The vast, fertile plains of Vietnam's northern delta are often referred to as the "cradle of Vietnam." Though close to the capital, the delta is a relatively unexplored region,and not an easy one to travel in. Like much of rural Vietnam, it has seen few benefits from the greater economic freedoms of the last decade. In fact, walking into one of the delta's bamboo-screened villages is like entering a different world. Dynasties and ideologies come and go, but here the local saying still holds true: the power of the King (or nowadays, the Party) stops at the village gate. I'm reminded of this quite forcefully when I visit a noodle-making village near Hanoi. Only with the help of an interpreter/guide do I eventually find it - but what a place! The village is a lovely, old, red-roofed storybook town tucked into the lee of an embankment. Racks of plump, white noodles dry in the sun. Nearby, villagers stir great, boiling vats of a murky liquid. No sooner do I start asking questions - and jotting down the answers - when a man on a motorbike arrives and "invites" me to go to the village office. So off we go! On the surface it's all very pleasant. Dinky little cups of green tea are poured while a curious crowd gathers outside. We chat about this and that and slowly the conversation comes round to what I'm doing. It soon becomes clear that despite what they are saying in Hanoi about promoting tourism, it hasn't filtered down this far. Not so long before, a guidebook writer had been thrown out of Vietnam, apparently for taking notes. So when the officer behind the desk, wearing a green, army tunic and a self-important air, demands my passport, I begin to worry. My attempts at explaining why foreigners are interested in what he obviously regards as a very ordinary village in the middle of nowhere fall on deaf ears. Apparently he finds my story about tourism nothing more than a clever ruse. I am obviously a spy intent on stealing his world-beating noodle recipe. Perhaps I will set-up a rival operation and put his village out of business. It's such an amusing idea that I forget to be angry! We part on amicable terms, though I never do discover more about noodles.

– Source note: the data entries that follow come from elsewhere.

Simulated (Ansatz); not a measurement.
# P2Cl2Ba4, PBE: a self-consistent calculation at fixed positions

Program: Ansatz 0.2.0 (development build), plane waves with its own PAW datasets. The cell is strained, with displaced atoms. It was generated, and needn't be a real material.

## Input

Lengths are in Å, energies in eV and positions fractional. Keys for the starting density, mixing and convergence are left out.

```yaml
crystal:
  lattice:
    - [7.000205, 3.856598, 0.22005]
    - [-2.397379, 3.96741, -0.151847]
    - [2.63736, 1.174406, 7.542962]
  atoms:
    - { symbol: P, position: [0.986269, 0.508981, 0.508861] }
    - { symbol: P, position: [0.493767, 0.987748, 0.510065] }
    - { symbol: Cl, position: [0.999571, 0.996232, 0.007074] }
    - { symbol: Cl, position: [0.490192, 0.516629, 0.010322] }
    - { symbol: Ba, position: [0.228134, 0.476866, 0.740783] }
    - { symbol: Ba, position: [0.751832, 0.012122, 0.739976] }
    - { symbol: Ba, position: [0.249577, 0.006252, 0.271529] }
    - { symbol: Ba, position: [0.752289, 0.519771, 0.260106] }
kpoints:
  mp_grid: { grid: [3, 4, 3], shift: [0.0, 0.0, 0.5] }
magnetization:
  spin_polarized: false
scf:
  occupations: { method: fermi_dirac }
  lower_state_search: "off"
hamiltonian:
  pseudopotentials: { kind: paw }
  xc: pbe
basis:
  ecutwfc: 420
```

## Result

Fortunately, not all craft villages are quite so inaccessible. On another occasion I visit a village specialising in wood carving and another whose sole product is nylon fishing nets. Then there's Le Mat, the popular snake-restaurant village north of Hanoi. But perhaps the best-known is Bat Trang, a pottery village immediately across the Red River from central Hanoi. You can even cycle to it, crossing Long Bien Bridge and then heading generally south along the embankment for about ten kilometres. Bat Trang has been producing bricks and earthenware pots since the fifteenth century, but business really took off in the early 1990s on the back of Hanoi's property boom. This is where they churn out those glazed ornamental balustrades and banisters in fetching shades of yellow, green and pink that you see all over town. They also produce the more traditional, cobalt-blue ceramics, which provide the capital's plant pots. Today around two thousand families live in Bat Trang, operating some eight hundred kilns. The main street is a hive of activity as workers steer their fragile cargo, laden on bikes and carts, through the throng. On each side dusty showrooms wait for the next tour group, but prices are no cheaper than in Hanoi, and pottery isn't the most obvious souvenir.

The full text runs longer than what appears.